Kat Brezler, a delegate who serves on the People For Bernie press committee, told Shadowproof the New York for Bernie delegation plans to file a legal challenge against the vote because the party did not follow Robert’s Rules of Order or a proper procedure for the meeting. They believe the vote for Cuomo as chair should be nullified or a Sanders delegate should be granted a co-chairmanship with the governor.
As Konst recounted, a little over one hour into the meeting, Reich called for a vote on making Cuomo the delegation chair. Fifteen people stood up to say they did not recognize the nominee and that they wanted to make a motion to nominate another person for the position. Delegates wanted to nominate Sanders at-large delegate Linda Sarsour, an American Muslim activist and prominent figure in the campaign. Reich ignored everyone. He pounded the gavel and indicated Cuomo had won the vote.

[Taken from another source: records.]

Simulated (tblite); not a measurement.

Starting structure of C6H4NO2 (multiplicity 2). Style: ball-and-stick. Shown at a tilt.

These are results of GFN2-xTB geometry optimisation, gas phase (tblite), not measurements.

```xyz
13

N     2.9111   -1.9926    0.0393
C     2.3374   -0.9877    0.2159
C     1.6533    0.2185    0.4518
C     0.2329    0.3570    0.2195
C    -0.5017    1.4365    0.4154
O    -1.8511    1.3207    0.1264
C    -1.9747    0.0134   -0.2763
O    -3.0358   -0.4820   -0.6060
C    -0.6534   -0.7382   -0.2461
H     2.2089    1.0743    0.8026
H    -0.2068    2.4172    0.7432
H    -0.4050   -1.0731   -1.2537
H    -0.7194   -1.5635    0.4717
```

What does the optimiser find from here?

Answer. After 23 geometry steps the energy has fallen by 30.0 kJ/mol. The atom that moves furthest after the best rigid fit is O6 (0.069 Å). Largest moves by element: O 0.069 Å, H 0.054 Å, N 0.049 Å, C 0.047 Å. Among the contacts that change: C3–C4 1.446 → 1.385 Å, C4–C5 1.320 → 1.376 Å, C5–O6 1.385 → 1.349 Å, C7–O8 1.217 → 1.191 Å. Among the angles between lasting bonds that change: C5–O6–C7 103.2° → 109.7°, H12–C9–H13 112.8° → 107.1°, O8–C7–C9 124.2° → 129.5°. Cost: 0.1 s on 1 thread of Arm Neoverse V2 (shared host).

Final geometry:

Konst rushed up to the microphone, along with Ahmed, to demand the chair of the meeting recognize those individuals trying to make motions. She informed the chair that there were twenty motions. The chair maintained those motions were not made when he asked.
Nomiki Konst demanding to know why the microphone was cut.
Nomiki Konst demanding to know why the microphone was cut.
According to Konst, she pointed to all the people making motions and then the microphone was shut off. She tried to follow Robert’s Rules of Order and the leadership of the meeting silenced her and everyone in the room trying to participate in the meeting.
Konst claimed Basil Smikle, the executive director of the New York State Democratic Party, was under the impression no Sanders delegate would motion during the meeting. No such agreement was made with the Democratic state party, but regardless, that did not mean a procedure could be ignored. She also claimed Reich told her it did not matter what Sanders delegates did. What happened during the meeting was entirely up to him.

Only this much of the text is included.